Vehicle Detection Algorithm Based on Dual Branch Feature Aggregation Network

doi:10.3778/j.issn.1002-8331.2405-0401

Abstract

Abstract: Vehicle target detection is an important part of autonomous driving. Existing vehicle target detection algorithms have not fully considered the advantages and disadvantages of CNN (convolutional neural network) and Transformer in feature extraction, which to some extent limits the overall performance of the network. This paper proposes a dual branch feature aggregation network consisting of CNN and Transformer. In the encoding stage, based on the respective advantages of CNN and Transformer, a dual branch backbone network is constructed to extract the feature information of the original image. By designing a multi-level spatial attention module and a dual branch feature aggregation module, the feature information between the two branches is guided to learn from each other. Finally, a dual branch attention module is constructed to further reduce the loss of feature information in deep neural networks. In the experimental section, the effectiveness of the proposed algorithm is further verified through ablation experiments and comparative experiments. Compared to mainstream object detection algorithms, it has improved by about 3.5% in the mAP (mean average precision) metric.

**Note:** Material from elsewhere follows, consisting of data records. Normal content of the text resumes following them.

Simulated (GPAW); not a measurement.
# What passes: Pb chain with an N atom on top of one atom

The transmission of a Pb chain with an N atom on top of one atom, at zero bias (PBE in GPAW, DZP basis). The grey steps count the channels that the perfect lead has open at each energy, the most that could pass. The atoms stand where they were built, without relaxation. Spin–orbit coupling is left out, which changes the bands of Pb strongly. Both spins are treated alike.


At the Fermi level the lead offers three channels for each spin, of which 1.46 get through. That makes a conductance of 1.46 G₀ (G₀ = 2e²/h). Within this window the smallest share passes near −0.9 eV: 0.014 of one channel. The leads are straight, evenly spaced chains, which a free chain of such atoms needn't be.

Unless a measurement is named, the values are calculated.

Key words: vehicle target detection, convolutional neural network (CNN), Transformer, dual branch, guided learning

摘要： 车辆目标检测是自动驾驶的重要环节，现有的车辆目标检测算法在特征提取方面没有充分考虑卷积神经网络（convolutional neural network，CNN）和Transformer各自的优缺点，一定程度上限制了网络的整体性能。提出了一种由CNN和Transformer组成的双分支特征聚合网络。在编码阶段，基于CNN和Transformer各自的优势，构建了双分支主干网络来提取原始图像的特征信息；通过设计的多级别空间注意力模块和双支路特征聚合模块，使两个分支间的特征信息相互引导学习；通过构建的双分支注意力模块来进一步减少深层神经网络中特征信息的丢失。在实验部分通过消融实验和对比实验进一步验证了所提算法的有效性，其相比主流的目标检测算法，在mAP（mean average precision）指标上提升了约3.5%。

关键词: 车辆目标检测, 卷积神经网络（CNN）, Transformer, 双分支, 引导学习

LYU Meng, MAO Shenghui, CHAI Liang, GAO Pengfei, SHI Lei. Vehicle Detection Algorithm Based on Dual Branch Feature Aggregation Network[J]. Computer Engineering and Applications, 2024, 60(22): 240-250.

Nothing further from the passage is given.